Yesterday, a three-judge Ninth Circuit panel revisited its own 2021 order and finally struck down California’s anti-mandatory employment arbitration law, Assembly Bill 51 (“AB 51”). In an opinion drafted by the former dissenting judge, Judge Sandra Ikuta, the new majority declared AB 51 was preempted by the Federal Arbitration Act (“FAA”).
The statute in question, signed into law by Governor Newsom in 2019, was California legislators’ third attempt to side-step the FAA. Two prior legislative enactments had been vetoed by former Governor Brown. Among other things, AB 51 made it unlawful for employers to require employees to agree to arbitration of claims pursuant to California’s Fair Employment and Housing Act or Labor Code—whether as a condition of employment or receipt of any other employment benefit, even with an opt-out provision. The law also purported to impose both civil and criminal penalties for violations. As Judge Ikuta noted in yesterday’s opinion, the legislators had made it obvious they were trying to evade the U.S. Supreme Court’s arbitration jurisprudence by carefully carving out from AB 51’s reach any agreements subject to the FAA.

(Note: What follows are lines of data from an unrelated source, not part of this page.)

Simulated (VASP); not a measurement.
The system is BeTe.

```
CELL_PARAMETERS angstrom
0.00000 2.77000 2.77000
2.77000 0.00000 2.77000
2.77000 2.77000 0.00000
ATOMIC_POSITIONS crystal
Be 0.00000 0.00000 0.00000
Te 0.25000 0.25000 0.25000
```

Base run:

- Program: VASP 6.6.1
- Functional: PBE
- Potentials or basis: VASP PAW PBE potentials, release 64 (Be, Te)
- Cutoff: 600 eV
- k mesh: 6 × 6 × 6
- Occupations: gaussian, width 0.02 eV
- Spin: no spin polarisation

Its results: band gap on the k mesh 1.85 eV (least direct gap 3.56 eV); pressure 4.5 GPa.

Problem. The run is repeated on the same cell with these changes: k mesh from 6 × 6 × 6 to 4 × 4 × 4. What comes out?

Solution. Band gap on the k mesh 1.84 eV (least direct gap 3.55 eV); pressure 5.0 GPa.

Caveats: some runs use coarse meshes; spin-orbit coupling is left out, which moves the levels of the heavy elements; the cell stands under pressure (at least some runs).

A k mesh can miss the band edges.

In late 2019, a coalition of business groups led by the U.S. Chamber of Commerce (“Chamber”) first challenged the law and were successful in getting a district court to enjoin its enforcement (as we reported here). Thereafter, in 2021, the same three judge panel issued an order holding that AB 51 was partially preempted by the FAA to the extent it purported to impose civil or criminal penalties on employers who obtained signed arbitration agreements; the panel left intact AB 51’s penalties for any employer who was unsuccessful in getting an employee to sign. In a sharply worded dissent, Judge Ikuta wrote that “the majority[‘s opinion] abet[ed] California’s attempt to evade the FAA and the Supreme Court’s caselaw by upholding this anti-arbitration law on the pretext that it bars only nonconsensual agreements.” Chamber of Com. v. Bonta, 13 F.4th 766, 782 (9th Cir. 2021) (Ikuta, J., dissenting). As she further explained, the former majority’s “holding mean[t] that an employer’s attempt to enter into an arbitration agreement with employees is unlawful, but a completed attempt is lawful. This tortuous ruling is analogous to holding that a statute can make it unlawful for a dealer to attempt to sell illegal drugs, but if the dealer succeeds in completing the drug transaction, the dealer cannot be prosecuted.” Id. at 791. Well, Judge Ikuta got the last word.
Following the U.S. Supreme Court’s June 2022 ruling in Viking River Cruises, Inc. v. Moriana, 142 S. Ct. 1906 (2022), the same three judge Ninth Circuit panel voted sua sponte to rehear the challenge to AB 51. The new majority opinion, written by Judge Ikuta, who was joined by Judge William Fletcher, held that AB 51 was preempted by the FAA in its entirety because it discriminated against the formation of arbitration agreements. The majority noted that AB 51 singled out arbitration provisions for different treatment than other contracts because “California law generally allows an employer to enter into a contract with an employee that includes non-negotiable terms as a condition of employment.” The majority also rejected California’s and the dissent’s argument that AB 51 merely targeted involuntary agreements, noting that non-negotiable agreements are not the same as involuntary agreements, and that the former are a routine part of daily life.
At this point, California may seek full en banc review, though it is unclear that AB 51 would fare better before the broader Ninth Circuit. As Judge Ikuta noted in her new majority opinion, at least two other Circuits have rejected similar laws that seek to prevent parties from entering into arbitration agreements. Furthermore, even if California could obtain its preferred outcome before the full Ninth Circuit, most commentators believe that AB 51 would meet its match before the U.S. Supreme Court.
Accordingly, in light of this new decision, employers are now free to resume requiring employees to execute arbitration agreements as a condition of employment—with or without opt-out provisions—without the specter of AB 51’s civil and criminal penalties. However, as Judge Ikuta noted, any such agreements remain subject to normal contract defenses—including unconscionability. Thus, employers may wish to consult counsel when designing mandatory arbitration programs and/or agreements.